WASHINGTON—This year marks the 30th anniversary of the fall of the Berlin Wall, and valuable lessons could be learned from former President Ronald Reagan’s policies and vision that contributed mightily to the bloodless collapse of the Wall and the Soviet empire.
Reagan repeatedly said that his strategy for the Soviet Union was simple: “We win, they lose.” But he knew the war against the Soviets wouldn’t be fought on the battlefield with guns and rockets.
As former British Prime Minister Margaret Thatcher put it, “Reagan won the Cold War without firing a shot.”
Lenczowski, who also served on Reagan’s National Security Council from 1983 to 1987, said the administration’s “strategic purpose was to try to connect with the peoples of the Soviet empire to make them feel as though they were not alone.”

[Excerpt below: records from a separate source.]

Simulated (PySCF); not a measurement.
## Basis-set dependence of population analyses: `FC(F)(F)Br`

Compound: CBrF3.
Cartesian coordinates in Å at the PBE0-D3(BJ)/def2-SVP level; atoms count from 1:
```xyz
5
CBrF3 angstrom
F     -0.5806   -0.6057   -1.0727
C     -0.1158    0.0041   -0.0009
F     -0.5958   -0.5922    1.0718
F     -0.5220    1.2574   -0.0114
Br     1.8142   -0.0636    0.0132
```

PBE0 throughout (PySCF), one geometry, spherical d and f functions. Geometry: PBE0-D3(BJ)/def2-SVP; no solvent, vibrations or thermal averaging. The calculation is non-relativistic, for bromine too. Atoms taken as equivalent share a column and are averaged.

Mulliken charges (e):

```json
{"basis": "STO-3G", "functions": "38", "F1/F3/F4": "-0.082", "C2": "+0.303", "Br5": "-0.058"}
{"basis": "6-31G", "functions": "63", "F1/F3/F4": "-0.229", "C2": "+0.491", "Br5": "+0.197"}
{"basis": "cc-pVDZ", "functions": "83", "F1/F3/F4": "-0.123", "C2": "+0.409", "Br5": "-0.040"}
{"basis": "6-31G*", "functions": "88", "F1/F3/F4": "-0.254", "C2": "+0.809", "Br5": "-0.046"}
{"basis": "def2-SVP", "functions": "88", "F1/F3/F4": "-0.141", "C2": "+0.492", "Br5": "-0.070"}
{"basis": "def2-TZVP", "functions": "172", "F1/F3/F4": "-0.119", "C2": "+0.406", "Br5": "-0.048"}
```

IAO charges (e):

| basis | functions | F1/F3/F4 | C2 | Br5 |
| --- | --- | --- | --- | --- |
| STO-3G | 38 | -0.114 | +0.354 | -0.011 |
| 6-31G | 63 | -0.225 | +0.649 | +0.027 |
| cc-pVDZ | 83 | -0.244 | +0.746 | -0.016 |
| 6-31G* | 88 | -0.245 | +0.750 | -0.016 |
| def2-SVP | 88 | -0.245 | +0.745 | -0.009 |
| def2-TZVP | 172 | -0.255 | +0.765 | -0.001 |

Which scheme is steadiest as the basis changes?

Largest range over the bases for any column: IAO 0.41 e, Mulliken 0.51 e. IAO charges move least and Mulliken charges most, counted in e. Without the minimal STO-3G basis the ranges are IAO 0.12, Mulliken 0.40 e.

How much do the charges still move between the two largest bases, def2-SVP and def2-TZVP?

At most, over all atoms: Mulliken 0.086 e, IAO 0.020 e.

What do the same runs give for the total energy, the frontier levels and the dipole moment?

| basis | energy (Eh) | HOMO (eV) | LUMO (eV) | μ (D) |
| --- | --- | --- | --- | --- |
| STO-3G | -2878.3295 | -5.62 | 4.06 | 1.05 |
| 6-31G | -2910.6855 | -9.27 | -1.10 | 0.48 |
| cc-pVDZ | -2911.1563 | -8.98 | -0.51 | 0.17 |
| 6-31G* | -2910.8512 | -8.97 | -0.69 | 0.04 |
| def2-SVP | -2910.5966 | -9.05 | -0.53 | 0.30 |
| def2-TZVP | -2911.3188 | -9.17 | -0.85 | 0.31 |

“Because the principal method of the rule of these regimes was to cram their people into a mold, into which they could not fit,” he said at an event hosted by the IWP on Nov. 15.
He noted that about 30 percent of the population in East Germany, for example, were secret informants of the regime, which created an atmosphere of fear and atomization of society.
“And then all of this was enforced by political correctness, by ideological conformity, and the monopoly by the regime of all the instruments of communication, information, and education,” he said.
‘The Great Communicator’
Reagan, who served as the 40th president of the United States, from 1981 to 1989, was known as “The Great Communicator.” He used radio broadcasting as one of the principal ways of connecting with people overseas.He ordered the strengthening of U.S. international broadcasters, including the Voice of America, Radio Free Europe, and Radio Liberty.
“We got $2.5 billion in order to strengthen the signals and the programming of those radios,” Lenczowski said.
Dissemination of America’s message abroad was a key part of the Reagan administration’s foreign policy, and a new technology back in the day had enabled it.
According to Kenneth Adelman, former U.S. ambassador to the United Nations and arms control director for Reagan, the technology was “the evolving global communications network which has made public diplomacy a more powerful instrument.”
An article by Adelman published in 1981 in Foreign Affairs magazine explained Reagan’s foreign policy approach.
‘Dankest Corridors of the Gulag’
In 1983, Reagan gave one of his famous speeches in which he branded the Soviet Union as an “evil empire” for the first time, and framed the conflict between the two superpowers as a struggle between “good and evil.”“This reverberated, as I like to say, in the dankest corridors of the Gulag,” Lenczowski said, referring to forced labor camps.
Reagan’s presidential rhetoric gave sudden hope to many dissidents and human rights activists inside the communist bloc, such as Vladimir Bukovsky and Nathan Sharansky, who were imprisoned in those Soviet gulags, he said.
Reagan, however, was fighting a domestic war as well. Many in Washington—including his own staff—believed that the U.S. government should be soft on communism and accept the Soviet regime as here for good.
The Berlin Wall
Reagan’s ideas were so radical at the time that almost no one believed he was right. But Reagan and some in his administration saw Soviet weakness and believed many things about their system were “contrary to human nature,” Lenczowski said.In 1987, Reagan called on Soviet leader Mikhail Gorbachev to “tear down this wall,” in his famous speech in Berlin.
According to Peter Robinson, Reagan’s speechwriter, however, “the State Department, the National Security Council, and the ranking American diplomat in Berlin all objected to it.”
“The president insisted on delivering the call anyway,” Robinson wrote in a Wall Street Journal op-ed in 2012.
Almost two and a half years later, on Nov. 9, 1989, the physical wall that divided East and West Berlin for nearly three decades was indeed taken down.
Despite all the domestic resistance, Reagan’s strategy worked. His policies, along with his public diplomacy, were instrumental in leading to the removal of the Wall, followed by the eradication of communism in Eastern Europe, and eventually, the fall of the Soviet Union in 1991.
According to Lenczowski, public diplomacy should be an integral part of today’s foreign policy establishment.
“The State Department has long had a culture that focuses principally on relations with governments, as opposed to relations with people,” he said.
Changing this culture, he said, “requires political leadership.”